Monitoring circuits

Okay, we've coded up a command with a circuit breaker, and given it a fallback command in the event the remote service is down. But how can we monitor it? Simply put--how can we detect if the circuit is open or closed?

Introducing the Hystrix Dashboard. With just a smidgeon of code, we can have another Spring Boot application provide us with a graphical view of things. And from there, we can test out what happens if we put the system under load, and then break the system.

To build the app, we first need to visit http://start.spring.io, and select Hystrix Dashboard and Turbine. If we also select Gradle and Spring Boot 2.0.0, and enter in our similar artifact details, we can produce another app. (Notice how handy it is to simply let everything be a Spring Boot app?)

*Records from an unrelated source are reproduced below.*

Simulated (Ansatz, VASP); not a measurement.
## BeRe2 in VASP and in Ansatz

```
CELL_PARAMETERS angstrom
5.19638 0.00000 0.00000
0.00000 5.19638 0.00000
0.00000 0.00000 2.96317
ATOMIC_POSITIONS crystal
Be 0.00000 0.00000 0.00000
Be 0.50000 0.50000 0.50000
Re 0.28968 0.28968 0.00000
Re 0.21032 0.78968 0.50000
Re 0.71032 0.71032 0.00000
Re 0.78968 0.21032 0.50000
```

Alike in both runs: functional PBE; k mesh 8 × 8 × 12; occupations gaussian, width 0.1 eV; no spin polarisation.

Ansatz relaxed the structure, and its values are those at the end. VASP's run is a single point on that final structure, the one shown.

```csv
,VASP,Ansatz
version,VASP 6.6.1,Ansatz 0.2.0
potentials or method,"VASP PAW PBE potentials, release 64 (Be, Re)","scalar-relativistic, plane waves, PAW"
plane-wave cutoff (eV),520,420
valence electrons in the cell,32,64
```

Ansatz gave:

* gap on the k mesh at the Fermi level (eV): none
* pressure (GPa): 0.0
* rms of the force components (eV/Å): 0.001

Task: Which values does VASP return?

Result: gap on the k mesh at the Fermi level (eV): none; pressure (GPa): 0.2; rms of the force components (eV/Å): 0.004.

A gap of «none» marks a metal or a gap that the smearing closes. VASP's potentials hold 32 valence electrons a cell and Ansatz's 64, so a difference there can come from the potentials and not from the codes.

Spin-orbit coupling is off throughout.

The build file is the same except for these dependency settings:

    buildscript { 
      ext { 
        springBootVersion = '2.0.0.M5' 
        springCloudVersion = 'Finchley.M3' 
      } 
      ... 
    } 
    ... 
    dependencies { 
      compile('org.springframework.cloud:spring-cloud-starter-
hystrix-dashboard') } dependencyManagement { imports { mavenBom "org.springframework.cloud:spring-cloud-
dependencies:${springCloudVersion}" } }

We can explain this preceding build file as follows:

  • We pick up spring-cloud-starter-hystrix-dashboard to build a UI for monitoring circuits
  • Again, we select Spring Cloud's Finchley BOM release with the dependencyManagement settings

To display the Hystrix dashboard, this is all we need:

    @SpringBootApplication 
    @EnableHystrixDashboard 
    public class LearningSpringBootHystrixDashboard { 
 
      public static void main(String[] args) { 
        SpringApplication.run( 
          LearningSpringBootHystrixDashboard.class); 
      } 
    } 

This previous tiny application can be described as such:

  • @SpringBootApplication declares this to be a Spring Boot application. We don't need @SpringCloudApplication, because we don't intend to hook into Eureka, nor institute any circuit breakers.
  • @EnableHystrixDashboard will start up a UI that we'll explore further in this section.
  • The class public static void main is used to launch this class.

To configure this service, we need the following settings:

    server: 
      port: 7979 

Hystrix Dashboard is usually run on port 7979.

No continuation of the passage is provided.